Being a graduate of Lancaster University, it could be said that I am rather partial to Lancashire accents, endearing as they are to someone who has to listen to "aaaaht geez" and "wight mate" daaaaaan saaaaf, but Transelement managed to sound like thoroughly pleasant people in the midst of the music, while at the same time commanding attention and holding stage presence.

What a pity, in fact, that they left the stage. An interminable gap followed before a motley collection of travelling tinkers appeared, trumping Transelement by being Scottish into the bargain. Somebody aged and bald, sporting a suit and a cigarette as though it were a prop in some unimaginably ghastly Noel Coward AmDram production, appeared and drawled in Glaswegian at us about the headline act, The Nectarine No.9, who were still unceremoniously tuning up, nattering to each other and generally ignoring the audience.
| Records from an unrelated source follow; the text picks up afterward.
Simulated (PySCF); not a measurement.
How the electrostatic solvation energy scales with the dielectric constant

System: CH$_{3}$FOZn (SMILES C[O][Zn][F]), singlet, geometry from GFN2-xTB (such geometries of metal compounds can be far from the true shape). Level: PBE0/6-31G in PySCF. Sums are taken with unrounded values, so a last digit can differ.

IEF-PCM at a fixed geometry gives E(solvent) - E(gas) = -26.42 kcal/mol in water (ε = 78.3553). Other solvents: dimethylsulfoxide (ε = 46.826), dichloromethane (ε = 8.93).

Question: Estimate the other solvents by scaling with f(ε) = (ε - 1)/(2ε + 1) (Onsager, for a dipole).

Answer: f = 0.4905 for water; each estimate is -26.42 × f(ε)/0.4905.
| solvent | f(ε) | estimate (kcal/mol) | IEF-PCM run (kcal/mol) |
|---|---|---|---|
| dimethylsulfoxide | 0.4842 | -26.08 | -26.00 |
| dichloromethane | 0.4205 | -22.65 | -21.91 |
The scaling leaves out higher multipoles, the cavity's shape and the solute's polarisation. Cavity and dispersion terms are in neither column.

The fossil descended from the stage and returned whence he came, but thereafter it got worse. FOUR (I ask you) electric guitars were apparently necessary, in addition to a Casio keyboard, a bass and drums. One of the guitarists had his back to the audience the entire time, while another looked like Richard Fairbrass's long-lost brother. Still another was (ostensibly, at least) the lead vocalist, a stout chap with the look of a used tea bag about him who, for some reason, decided that EVERY song had to end by him falling to his knees and sticking his manky guitar against an amplifer. This, needless to say, would have been quite horrendous enough if it wasn't for the fact that the ensuing noise was infinitely more listenable than his vocals.

Oh well, you win some and you lose some. Even recent single Constellations Of My Vanity was played as if the band were in the rehearsal room rather than playing to an expectant audience. When they finally left the stage to lacklustre applause, the lights came straight up. No encore was really necessary, after all.